I just finished The Three Weissmanns of Westport by Cathleen Schine.

The Three Weissmanns of Westport

I ordered this book from the library months ago, because it got a great review in the NY Times. (Dominique Browning called it “sparkling, crisp, clever, deft, hilarious and deeply affecting.”)

In fact, when I requested the book from the library, I was number 837 in the queue: the longest line I’ve ever been in at NYPL.

Needless to say, I had high expectations.

And for the most part—until about the last 60 pages—I was thoroughly enchanted.

But I should have known better, because at its core, the primary conflict of this book is divorce. And God knows that I really hate divorce.
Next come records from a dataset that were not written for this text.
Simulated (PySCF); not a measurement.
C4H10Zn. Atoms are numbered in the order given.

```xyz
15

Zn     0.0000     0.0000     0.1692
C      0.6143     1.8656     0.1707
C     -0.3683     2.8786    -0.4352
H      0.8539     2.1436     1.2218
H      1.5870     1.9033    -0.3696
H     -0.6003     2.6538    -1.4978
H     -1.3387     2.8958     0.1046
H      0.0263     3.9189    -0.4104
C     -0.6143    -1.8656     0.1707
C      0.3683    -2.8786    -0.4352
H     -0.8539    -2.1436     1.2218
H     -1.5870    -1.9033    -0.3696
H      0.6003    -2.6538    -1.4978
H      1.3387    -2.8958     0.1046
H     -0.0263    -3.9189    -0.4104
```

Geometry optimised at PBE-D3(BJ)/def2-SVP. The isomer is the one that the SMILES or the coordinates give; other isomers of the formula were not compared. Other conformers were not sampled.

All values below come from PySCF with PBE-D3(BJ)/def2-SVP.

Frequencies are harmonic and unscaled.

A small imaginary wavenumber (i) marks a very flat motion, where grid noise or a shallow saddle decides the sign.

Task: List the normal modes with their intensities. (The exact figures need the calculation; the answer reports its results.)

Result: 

Here are 5 things I learned from The Three Weissmanns of Westport anyway (and yes, there are a few spoilers):

  1. If you start reading a book, and its plot seems just like the plot of a beloved novel (hint: Blank and Blankibility) by an even more beloved author (ahem, Blank Austen), remember that it is 2010 and that authors in this day and age like to throw their own curve balls. Don’t expect Marianne to end up with Colonel Brandon. Just don’t. Or you might get your heart a little bit broken when she turns out to be a lesbian.
  2. Divorce rarely ends well, and never quite works out like The Parent Trap when there’s another (younger, smarter, sexier, ruthless) woman involved. Of course, don’t expect things to work out perfectly between cheater-husband and other-woman either.
  3. If you are a woman who’s nearing 50, and are hit on by a 35-year-old super hot actor, consider the possibility that he may not be into you just for your looks and sex appeal. He may want something else. Accept that now, and enjoy the sex.
  4. This is not Euripides or As You Like it, and there is no deus ex machina. Don’t wait for it. A related lesson: people die when they are old.
  5. Finally—and most importantly—if you have lost all of your money, you are not going to get it all back, no matter how unfairly you lost it. (We all should have learned this lesson from Kevin Bacon and Kira Sedgwick.) Be smart and don’t give it all to the aforementioned super hot actor until you’ve had your lawyer check out his investments.

One final note: I concur with Dominique Browning’s prediction that this will be a movie in the next few years. I will probably go. And I will probably enjoy it until the last 20 minutes when I will leave the theater and make up my own ending that’s a little less “realistic” and a little more like Blank and Blankibility.